In this mini-project, we work collaboratively with a team to create an ETL (Extract, Transform, Load) pipeline using Python and Pandas. The goal of the project is to extract data from Excel files, transform it, and ultimately load it into a Postgres database. The project consists of several tasks that will guide you through the process of creating a Category DataFrame, a Campaign DataFrame, and a Contacts DataFrame.
- Brandon
- Judy
- Nilusha
- Zohair
Extract and transform the data from the "crowdfunding.xlsx" Excel file to create a Category DataFrame. This DataFrame should contain the following columns:
- "category_id": Sequential identifiers from "cat1" to "catn" representing unique categories.
- "category": Contains only the category titles.
The resulting Category DataFrame should look like this:
category_id | category |
---|---|
cat1 | Technology |
cat2 | Art |
cat3 | Music |
cat4 | Food |
... | ... |
In this part of the project, we clean and manipulate the data, including renaming, reordering, and dropping columns as needed.
Create a Campaign DataFrame by extracting and transforming data from the "crowdfunding.xlsx" file. This DataFrame should contain information about crowdfunding campaigns. Your transformations should include renaming, reordering, and dropping columns to ensure that the data is organized effectively.
Extract and transform the data from the "contacts.xlsx" Excel file to create a Contacts DataFrame. This DataFrame should include relevant contact information for the crowdfunding campaigns.

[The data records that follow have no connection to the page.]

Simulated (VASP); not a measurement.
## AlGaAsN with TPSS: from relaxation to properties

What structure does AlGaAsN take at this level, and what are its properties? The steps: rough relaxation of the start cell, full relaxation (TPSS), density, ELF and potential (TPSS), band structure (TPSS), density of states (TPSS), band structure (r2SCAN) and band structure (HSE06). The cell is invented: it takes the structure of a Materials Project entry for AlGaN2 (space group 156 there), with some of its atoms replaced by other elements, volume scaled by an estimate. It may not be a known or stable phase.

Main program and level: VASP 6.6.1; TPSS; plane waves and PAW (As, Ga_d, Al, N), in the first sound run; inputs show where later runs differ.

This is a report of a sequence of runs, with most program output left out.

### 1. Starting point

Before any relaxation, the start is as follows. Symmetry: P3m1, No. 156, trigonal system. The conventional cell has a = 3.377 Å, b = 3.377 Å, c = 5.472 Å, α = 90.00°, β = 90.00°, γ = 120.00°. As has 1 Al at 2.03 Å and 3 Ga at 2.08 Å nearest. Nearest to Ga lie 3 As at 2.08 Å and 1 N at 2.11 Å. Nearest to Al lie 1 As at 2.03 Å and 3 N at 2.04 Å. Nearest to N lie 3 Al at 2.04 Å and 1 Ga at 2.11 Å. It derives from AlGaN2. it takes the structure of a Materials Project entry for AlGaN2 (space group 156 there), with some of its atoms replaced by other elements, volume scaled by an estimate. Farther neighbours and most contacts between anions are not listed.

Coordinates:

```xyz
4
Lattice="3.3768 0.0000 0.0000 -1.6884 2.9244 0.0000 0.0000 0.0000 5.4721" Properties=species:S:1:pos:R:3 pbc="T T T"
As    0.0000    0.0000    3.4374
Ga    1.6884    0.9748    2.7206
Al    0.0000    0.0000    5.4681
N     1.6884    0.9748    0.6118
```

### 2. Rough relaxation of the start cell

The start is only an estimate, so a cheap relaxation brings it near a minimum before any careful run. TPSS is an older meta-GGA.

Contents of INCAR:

You will upload the transformed data from the Category, Campaign, and Contacts DataFrames into a Postgres database. Define the table schemas appropriately to match the data structures of each DataFrame.
In this mini-project, we have learned how to build an ETL pipeline using Python and Pandas. We have successfully extracted, transformed, and loaded data from Excel files into a Postgres database, creating a foundation for further analysis and insights.